Non-human identities push identity security into uncharted territory

Enterprises are grappling with an identity attack surface that keeps expanding and slipping out of reach, according to Veza.

identity teams security permissions

Permissions growth outstrips oversight

Permissions now grow faster than teams can track them. Enterprises often operate with hundreds of millions of active entitlements, each defining what an identity can do in a system. Veza measured more than 230 billion permissions across its dataset.

This volume creates persistent blind spots. Security teams manage access requests, audits, and incidents at the same time that new permissions are added through cloud services, SaaS tools, and automation. Over time, unused and excessive access accumulates. The report describes this buildup as identity debt, a condition where access risk compounds quietly inside day to day operations.

“When you see the complexity of relationships across billions of permissions at scale, the magnitude of the challenge of achieving least privilege comes into focus,” said Rich Dandliker, head of strategy at Veza. “It is no surprise that enterprises are struggling with it. This is a difficult and important problem.”

Dormant and orphaned accounts remain active

The executive summary highlights the scale of inactive identities that still hold access. Veza found roughly 3.8 million dormant accounts across the dataset, representing 38% of all identity provider users. These accounts showed no activity for at least 90 days and continued to authenticate.

Orphaned accounts add another layer of exposure. Researchers identified 824,000 active identities with no associated owner in HR systems, about 8% of all identity provider users. These accounts typically persist after incomplete offboarding or system changes, and they often escape routine review.

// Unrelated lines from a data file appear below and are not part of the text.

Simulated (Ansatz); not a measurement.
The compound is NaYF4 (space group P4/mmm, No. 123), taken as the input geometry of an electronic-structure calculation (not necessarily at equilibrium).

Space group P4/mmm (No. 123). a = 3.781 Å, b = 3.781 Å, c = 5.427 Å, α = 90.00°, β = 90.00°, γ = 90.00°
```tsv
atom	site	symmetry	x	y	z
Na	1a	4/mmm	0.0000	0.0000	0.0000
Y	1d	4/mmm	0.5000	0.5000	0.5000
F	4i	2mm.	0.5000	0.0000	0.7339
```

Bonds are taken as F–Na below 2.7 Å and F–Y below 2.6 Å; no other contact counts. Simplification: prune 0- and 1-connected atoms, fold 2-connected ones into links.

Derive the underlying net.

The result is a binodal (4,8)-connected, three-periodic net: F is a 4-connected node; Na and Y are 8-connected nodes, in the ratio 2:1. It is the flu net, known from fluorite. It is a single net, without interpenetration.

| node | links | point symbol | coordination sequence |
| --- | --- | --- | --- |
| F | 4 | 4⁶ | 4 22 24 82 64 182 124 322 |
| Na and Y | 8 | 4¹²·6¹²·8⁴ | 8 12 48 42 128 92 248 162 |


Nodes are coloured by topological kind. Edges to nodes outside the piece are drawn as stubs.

The growth trend is steep. Dormant accounts nearly doubled year over year, while orphaned identities increased by about 40%. Each lingering account expands the pool of credentials available for misuse.

Human identities carry extensive access

The average worker in the dataset held 96,000 permissions spanning applications, data stores, and infrastructure. These entitlements reflect years of role changes, temporary access grants, and inherited group memberships.

Veza also found that 78,000 former employees still retained active credentials, representing 3% of all users. Even when HR systems flagged accounts as inactive, 38% of those identities continued to hold live entitlements in core business applications.

This pattern shows how access outlives employment status. Identity lifecycle gaps leave business systems exposed long after a role ends, especially when access reviews rely on snapshots instead of continuous validation.

Non-human identities dominate the landscape

Service accounts, API keys, tokens, and automation credentials now outnumber human users by a ratio of 17 to 1. Every automated workflow introduces additional identities, many created without a defined owner or expiration.

Privilege concentration stands out in the data. Just 2,188 machine identities, about 0.01 percent of the total, controlled 80% of cloud resources, giving a small group of accounts extensive authority across environments.

Non-human identities persist indefinitely unless revoked. Unlike employees, they lack natural lifecycle triggers. Their access often spans infrastructure, data, and deployment pipelines, which amplifies the impact of any single compromise.

Bad permissions multiply through daily operations

The report categorizes problematic access into four groups: over privileged, residual, ungoverned, and policy violating permissions. Each category emerges from routine business activity such as onboarding, job changes, local account creation, or bypassed controls.

Permissions classified as safe and compliant dropped from 70% in 2024 to 55% in 2025. Ungoverned permissions drove most of the shift, rising from 5% to 28% of the total.

Local accounts created outside centralized identity tools contributed heavily to this growth. These accounts bypass standard workflows and remain invisible to governance systems.

MFA gaps leave predictable openings

Authentication controls show limited improvement. 13% of enterprise users in the dataset still lacked MFA. Among users with MFA enabled, many relied on SMS or email verification, which accounted for 6% of Okta users measured in the study.

Weak authentication often overlaps with dormant and orphaned identities. Accounts with minimal protection and no owner persist over time and generate fewer alerts, which makes them easier to misuse.

Identity risk becomes a business metric

The report frames identity security as an enterprise wide issue. Boards, regulators, and insurers increasingly ask for proof of control over who can access systems and data. Veza’s data shows that many organizations lack continuous visibility across human and non-human identities.

The research points to a shared pattern across industries: identities accumulate, permissions spread, and oversight lags behind growth. These conditions shape the access layer that attackers target most often.

“With billions of permissions to manage, security and identity teams are struggling to maintain and enforce the principle of least privilege across their organizations,” noted Phil Venables, a cybersecurity leader, partner at Ballistic Ventures, and former CISO of Google Cloud. “Excessive privileges, dormant accounts, and over permissioning are widespread.”